Other sprayer manufacturers report the same trend.
Skip the rinse
With direct injection systems, chemical is directly injected into the sprayer line and mixed with a carrier, typically water, right before it is sprayed through the nozzles. This bypasses the need to have one big mix tank that has to be cleaned. The only part that has to be cleaned is the plumbing on the spray boom.
This sprayer technology isn’t new. It has been around since the 1980s. Ag Chem, now owned by AGCO, was one of the first to offer it on its TerraGator and RoGator sprayers under the brand name Talon. AGCO’s Miller says early systems were complex to run and cumbersome to calibrate, which limited use of the products.
New and improved
In 2004, Ag Chem switched to injection pumps called Sidekick made by Raven Industries, and in 2011, upgraded to Raven’s Sidekick Pro. John Deere and Hagie also use Raven’s system. Miller says the newest iteration is much simpler to use, and calibration can be done remotely on a closed-loop system, eliminating the need for manual calibration catch tests. Chemicals can be variably applied at different rates from an in-cab control console.

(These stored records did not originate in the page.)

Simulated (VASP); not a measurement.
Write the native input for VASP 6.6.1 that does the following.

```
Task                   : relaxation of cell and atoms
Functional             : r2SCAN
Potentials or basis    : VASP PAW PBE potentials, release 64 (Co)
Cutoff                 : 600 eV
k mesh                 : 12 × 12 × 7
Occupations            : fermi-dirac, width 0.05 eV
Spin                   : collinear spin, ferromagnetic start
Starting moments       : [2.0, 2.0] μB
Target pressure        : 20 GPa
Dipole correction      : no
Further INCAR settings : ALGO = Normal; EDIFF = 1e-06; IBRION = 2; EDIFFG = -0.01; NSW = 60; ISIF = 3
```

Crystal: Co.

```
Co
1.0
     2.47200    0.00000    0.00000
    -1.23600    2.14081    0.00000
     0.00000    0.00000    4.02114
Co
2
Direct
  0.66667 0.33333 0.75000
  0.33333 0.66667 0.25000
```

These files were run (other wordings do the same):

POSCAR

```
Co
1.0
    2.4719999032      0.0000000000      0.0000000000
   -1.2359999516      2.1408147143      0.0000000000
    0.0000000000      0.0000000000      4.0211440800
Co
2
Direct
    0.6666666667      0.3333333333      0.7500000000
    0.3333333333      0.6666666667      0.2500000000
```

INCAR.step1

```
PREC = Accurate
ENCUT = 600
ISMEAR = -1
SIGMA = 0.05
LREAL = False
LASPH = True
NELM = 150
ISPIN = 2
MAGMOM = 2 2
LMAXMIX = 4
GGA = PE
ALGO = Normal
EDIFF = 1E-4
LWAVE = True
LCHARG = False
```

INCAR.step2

These advancements in the technology, paired with the growing need for multiple chemicals to control glyphosate- resistant weeds, have driven the resurgence in sales of direct injection sprayers.
Other companies offer comparable systems under different brand names. TeeJet, for example, has offered direct chemical injection systems for years under the TASC, Legacy and now Aeros product names.
All of the systems share the same basic function, which is to inject concentrated
chemicals and water into an in-line mixer on the sprayer. The same system used to apply chemicals also can be used to apply a nitrogen stabilizer with anhydrous ammonia. Typical components include product tanks, pumps, an in-line mixer and electronic shutoff valves. Rates are controlled from an in-cab console.
Benefits of injection
University of Illinois Extension says sprayers equipped with these systems offer some advantages over conventional sprayers.
You can quickly change from one chemical product to another without which is used for water only. The only thing that has to be cleaned is the plumbing on the spray boom.
Operator exposure is reduced. There are no leftover “mixed” chemicals at the end of the field to dispose of. Unused concentrated chemical remains safe and secure in a dedicated holding tank.
And chemical application rates can be adjusted by varying the concentration of chemical injected into the carrier.
Duane Friend, an Extension educator with the University of Illinois, says the decision to upgrade should be based on economics, potential time savings and what is environmentally sound.
Direct injection systems can be ordered as an option on new sprayers or purchased as an after-market kit. A typical two-pump injection system can cost anywhere from $15,500 to $17,000, dealer list price, depending on the required components.
Manufacturers say the cost can be recouped in a few years from chemical savings that result from more accurate dosing.
How direct injection system works
Raven makes a two-tank, two-pump direct injection system called Sidekick Pro, featured on AGCO ’s RoGator sprayers, among others. Chemicals are stored in separate tanks, each with its own pump.
Here’s how the chemicals are dispensed:
Chemicals from each of the tanks go through the tank valve (A), strainer (B) and suction valve (C). This valve can be used to pull product from the chemical tank or clean water from the fresh water tank. The chemical pump (D) doses the prescribed amount of chemical and sends it through the pressure valve (E), where chemical
or fresh water can be recirculated back to the tank or injected (F) into the carrier solution. The carrier solution, typically water, is held in the main stainless-steel tank. From the injection point, the prescribed amounts of water and chemicals are carried through the mix chamber (not shown) and out to the boom before being sprayed out the sprayer.